“Do you want to see the new way I invented to get on a swing?” My Six Year Old Asked, “First you back way up and then you imagine you’re a unicorn with no horn and then you run and jump on the swing.”
“Wouldn’t a unicorn with no horn just be a horse?” I asked her.
“No Daddy,” she said with exasperation. “I mean a unicorn whose horn blew off in the wind. You have to imagine you’re a unicorn that lost its horn and you have to run faster than the wind to get it back.”
“Does imagining that help you run faster?” I asked
“Oh yeah!” she exclaimed.
“Daddy, I got a paper cut.” My Six Year Old informed me.
“I’m sorry,” I said, “let me see it. Is it bleeding?”
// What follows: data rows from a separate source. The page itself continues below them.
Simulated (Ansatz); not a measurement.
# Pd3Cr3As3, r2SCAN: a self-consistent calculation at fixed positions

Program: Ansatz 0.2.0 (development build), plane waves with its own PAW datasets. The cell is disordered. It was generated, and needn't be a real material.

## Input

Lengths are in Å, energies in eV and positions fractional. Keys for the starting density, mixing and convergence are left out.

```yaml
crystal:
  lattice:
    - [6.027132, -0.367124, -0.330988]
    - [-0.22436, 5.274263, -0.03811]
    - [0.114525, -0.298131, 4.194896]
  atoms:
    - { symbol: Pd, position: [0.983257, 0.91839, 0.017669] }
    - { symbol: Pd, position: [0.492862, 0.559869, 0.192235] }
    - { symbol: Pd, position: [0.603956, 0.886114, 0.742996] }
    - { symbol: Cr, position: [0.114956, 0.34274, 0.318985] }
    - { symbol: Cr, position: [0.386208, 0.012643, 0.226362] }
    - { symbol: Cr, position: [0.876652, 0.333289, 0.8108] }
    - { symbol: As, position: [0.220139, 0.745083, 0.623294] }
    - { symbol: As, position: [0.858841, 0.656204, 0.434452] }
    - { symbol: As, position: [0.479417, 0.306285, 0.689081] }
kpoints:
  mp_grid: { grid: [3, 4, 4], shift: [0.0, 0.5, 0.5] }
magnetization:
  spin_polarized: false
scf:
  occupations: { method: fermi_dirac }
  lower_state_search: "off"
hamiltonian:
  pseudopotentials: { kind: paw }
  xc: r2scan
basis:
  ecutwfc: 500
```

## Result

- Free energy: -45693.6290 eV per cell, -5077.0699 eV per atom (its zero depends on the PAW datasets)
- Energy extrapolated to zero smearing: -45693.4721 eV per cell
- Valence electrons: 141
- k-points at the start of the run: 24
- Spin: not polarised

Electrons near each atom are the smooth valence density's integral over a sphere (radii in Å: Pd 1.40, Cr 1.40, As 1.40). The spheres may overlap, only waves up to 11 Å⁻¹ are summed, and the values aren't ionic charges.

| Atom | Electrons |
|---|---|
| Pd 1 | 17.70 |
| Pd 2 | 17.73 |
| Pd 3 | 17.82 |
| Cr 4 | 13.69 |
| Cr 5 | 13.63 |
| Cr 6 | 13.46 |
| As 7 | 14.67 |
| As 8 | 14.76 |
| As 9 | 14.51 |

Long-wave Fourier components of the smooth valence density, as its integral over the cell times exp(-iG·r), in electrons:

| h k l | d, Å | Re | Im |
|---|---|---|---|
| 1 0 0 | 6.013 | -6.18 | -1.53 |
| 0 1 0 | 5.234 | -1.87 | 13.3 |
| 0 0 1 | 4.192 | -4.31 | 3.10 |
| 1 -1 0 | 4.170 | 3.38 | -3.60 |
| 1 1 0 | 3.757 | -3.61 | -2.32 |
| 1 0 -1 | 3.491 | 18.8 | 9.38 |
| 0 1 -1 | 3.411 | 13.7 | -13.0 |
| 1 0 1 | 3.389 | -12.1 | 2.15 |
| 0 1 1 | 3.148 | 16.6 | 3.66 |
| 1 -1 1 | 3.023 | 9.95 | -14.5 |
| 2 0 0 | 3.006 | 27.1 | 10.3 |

“Well,” she replied, “it isn’t bleeding right now, but I think it is going to start bleeding soon. Daddy, can I please have a preemptive band-aid before it starts bleeding?”
“Would you like me to sing to you?” I asked My Six Year Old as I tucked her into bed.
“Sure!” she said with excitement, “how about Peter and the Wolf? You’re going to need a french horn, a violin, an oboe, a bassoon, a clarinet, and then you do the timpani drum, add some sound effects, and a story teller. I guess you could have a story teller robot if you want.”
“Sweetie,” I said, “I am not going to do a performance of Peter and the Wolf.”
“Oh yeah,” she replied, “I guess that’s more of a wake up song.”